The weather has been warm, 29C to 33C every day, and for Steve he is again counting the sockless days, only wearing them for mountain biking. The next day we were off to hike around the natural hot springs, holy, hot, hot, hot. At the source the water temperature was 80C and as it flowed downstream there was a cooling effect. Not too sure how hot it was but I could not lay there as long as Steve. The cool shower after felt great. Back at the guesthouse we spent a couple hours sharing wine and talking to Santi and learning about his upbringing and northernThai people. What an eye opener, we have so much and take so much for granted. Later it was off to find a place for dinner, a little ride out of town and we stumble across this full on Thai BBQ buffet. Yet another new experience. The owner took us around and explained how the whole process works. First you get the meat, tofu, veggies and spices , then you take your goodies to your table where they have now brought a container full of hot coals with a large domelike pot with a chunk of pork fat on top of it. You then rub the fat to season the cook wear. They also give you a large teapot filled with broth, then you put your meat on first as it will take the longest to cook then later add your veggies, spices and lastly the noodles as they take about one minute to cook. The outer rim is for the broth. Very tasty and fun to hang out and watch the locals.
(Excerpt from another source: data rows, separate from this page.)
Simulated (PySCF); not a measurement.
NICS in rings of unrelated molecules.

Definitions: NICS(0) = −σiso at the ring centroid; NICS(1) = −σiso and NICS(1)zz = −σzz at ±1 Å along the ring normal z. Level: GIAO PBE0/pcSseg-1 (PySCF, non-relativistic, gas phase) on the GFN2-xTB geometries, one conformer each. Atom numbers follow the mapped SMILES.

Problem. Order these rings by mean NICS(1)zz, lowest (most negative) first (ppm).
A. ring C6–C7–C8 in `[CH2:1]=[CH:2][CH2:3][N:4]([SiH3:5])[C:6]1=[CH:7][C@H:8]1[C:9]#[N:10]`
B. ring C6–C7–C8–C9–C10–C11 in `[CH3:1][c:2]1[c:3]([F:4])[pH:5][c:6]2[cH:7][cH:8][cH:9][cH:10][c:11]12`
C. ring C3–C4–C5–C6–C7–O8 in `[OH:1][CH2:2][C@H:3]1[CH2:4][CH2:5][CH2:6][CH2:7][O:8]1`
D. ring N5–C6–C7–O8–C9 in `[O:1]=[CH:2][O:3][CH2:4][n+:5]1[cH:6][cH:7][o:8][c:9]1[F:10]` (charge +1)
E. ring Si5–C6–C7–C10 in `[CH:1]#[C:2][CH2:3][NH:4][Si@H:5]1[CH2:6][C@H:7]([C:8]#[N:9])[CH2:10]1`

The next day was an incredable afternoon spent riding bareback on top of Penagn our elephant. She was so gentle in nature but bumpy to ride. She's 50 years old and led us along with our guide who walks behind her, smelling her wicked farts and keeping her from heading down steep slopes. It was one of the things that I've always wanted to do, you know the bucket list thing, only regret is not wearing pants since their skin is not soft and smooth but coarse with prickly hairs a couple inches long. Way worse than Steve's day old facial growth other wise known as prick face. We rode for a couple hours through the mountains and down to the river where we played and got tossed in. Penagn would lower her head into the water and we were told to lean back and hang on to this plastic covered chain. She'd lift her head and start shaking like a dog. I was the first to fly off! Steve was able to stand on her bony backside like a wanna be circus performer. What a rush it was to play in the river and have her spray trunk fulls of water on us over and over again! Great day and later we got soak in the camp's hot spring fed hot tubs. Next day we said our goodbyes to Santi, it was very special to have him hug both Steve and I as the Thais typically do not show signs of affection in public. There he was hugging us both on the street, exchanging email addresses and offering assistance in the future. It's back to Chiang Mai to start planning the next adventure.